This may sound farfetched or hysterical. But HP isn't a place given to hysteria. This is the world's largest tech company, an outfit that did $118 billion in sales last year and earned a net profit of more than $8 billion, one that employs 321,000 people worldwide, about 100,000 of them in the United States. HP also operates one of the world's leading industrial research labs, with 600 scientists working under the direction of Prith Banerjee, an Indian-born computer scientist with a background in academia and start-ups. Banerjee says the rest of the world has been rapidly boosting spending on science and technology, while the United States has been, in effect, scaling back. "There is a perfect storm headed toward our tech industry," he says.

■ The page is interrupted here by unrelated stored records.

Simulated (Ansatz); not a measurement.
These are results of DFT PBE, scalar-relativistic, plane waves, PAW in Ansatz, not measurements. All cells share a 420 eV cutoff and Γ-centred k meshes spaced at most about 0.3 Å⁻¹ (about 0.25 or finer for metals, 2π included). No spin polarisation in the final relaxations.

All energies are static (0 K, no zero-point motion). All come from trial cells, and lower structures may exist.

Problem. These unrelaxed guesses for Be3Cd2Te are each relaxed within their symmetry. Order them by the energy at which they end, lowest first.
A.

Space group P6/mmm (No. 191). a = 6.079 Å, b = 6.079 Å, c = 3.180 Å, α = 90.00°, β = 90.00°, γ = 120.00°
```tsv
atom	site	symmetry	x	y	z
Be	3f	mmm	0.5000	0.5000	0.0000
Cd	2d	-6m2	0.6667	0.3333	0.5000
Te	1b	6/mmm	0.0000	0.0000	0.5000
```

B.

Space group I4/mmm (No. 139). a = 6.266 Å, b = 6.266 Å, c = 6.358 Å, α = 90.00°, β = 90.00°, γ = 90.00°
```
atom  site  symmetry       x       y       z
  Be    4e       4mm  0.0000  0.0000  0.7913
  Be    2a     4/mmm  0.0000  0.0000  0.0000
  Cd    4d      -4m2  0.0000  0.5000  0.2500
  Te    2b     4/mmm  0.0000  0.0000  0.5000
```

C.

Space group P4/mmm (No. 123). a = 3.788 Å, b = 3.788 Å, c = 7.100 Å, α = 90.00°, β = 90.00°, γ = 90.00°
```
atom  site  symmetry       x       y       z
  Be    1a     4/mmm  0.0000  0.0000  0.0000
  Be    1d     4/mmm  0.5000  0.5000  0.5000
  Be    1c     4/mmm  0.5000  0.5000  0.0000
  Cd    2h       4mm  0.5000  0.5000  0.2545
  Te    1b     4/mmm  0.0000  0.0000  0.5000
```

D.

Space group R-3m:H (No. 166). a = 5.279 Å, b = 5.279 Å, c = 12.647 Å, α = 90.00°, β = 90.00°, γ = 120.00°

At HP, the concern reaches the very highest levels of the company. Shane Robison, HP's chief strategy and technology officer, says he'd like to see the following: a permanent research-and-development tax credit, which would encourage tech companies to do more basic science research, which in turn would benefit everyone, not just the company that conducts the research; more government funding for basic science research; more spending on education; and changes in immigration laws to help foreign-born students who study in the United States to stay in this country afterward. "The technology industry is one of the crown jewels of our country," Robison says. "It's the one industry where we stand head and shoulders above the rest of the world. We need to protect that."
Congress has more pressing concerns, in the form of failing banks and automakers. But maybe we should just let the automakers die and pump money into technology instead. Detroit failed because it ignored or dismissed the threat from foreign rivals and kept on making the wrong kind of cars. In contrast, companies in the ever-paranoid Valley are fully aware of the danger they face. They're not pleading with the government for a handout; they're pleading for more investment in education. They're not making excuses for inferior products or asking for protection from competition through limits on imports; they're making the best products in the world and are happy to compete, but need more brainpower to stay ahead.
Nobody at HP wants to come out and say we should let automakers die. But it must gall them to see bright, aspiring scientists starved of funding while Detroit gets rewarded for its stupidity. Stan Williams, a senior fellow at HP Labs and an expert in nanotechnology research, expresses the notion politely when he says, "I think we should strengthen the strong."
Williams, a Ph.D. chemist, has spent the past decade pleading with Congress to devote more funding to research and education in the sciences. So far it hasn't happened. Last year, on a trip to India, he kept running into Indian scientists who did Ph.D.s in the United States and worked here, but had recently returned to India—not for sentimental reasons, but because they wanted their kids to grow up in a place with the best opportunities, and, shockingly enough, in their minds the United States was no longer that place. Soon after, Williams traveled to China, where the government is creating the world's largest nanotechnology research facility and dishing out grants of as much as $100 million to veteran scientists. One woman he met, a 28-year-old fresh out of graduate school, had been given $5 million to pursue nanotech research. "In the United States," he says, "a young assistant professor would struggle to raise $50,000, let alone $5 million."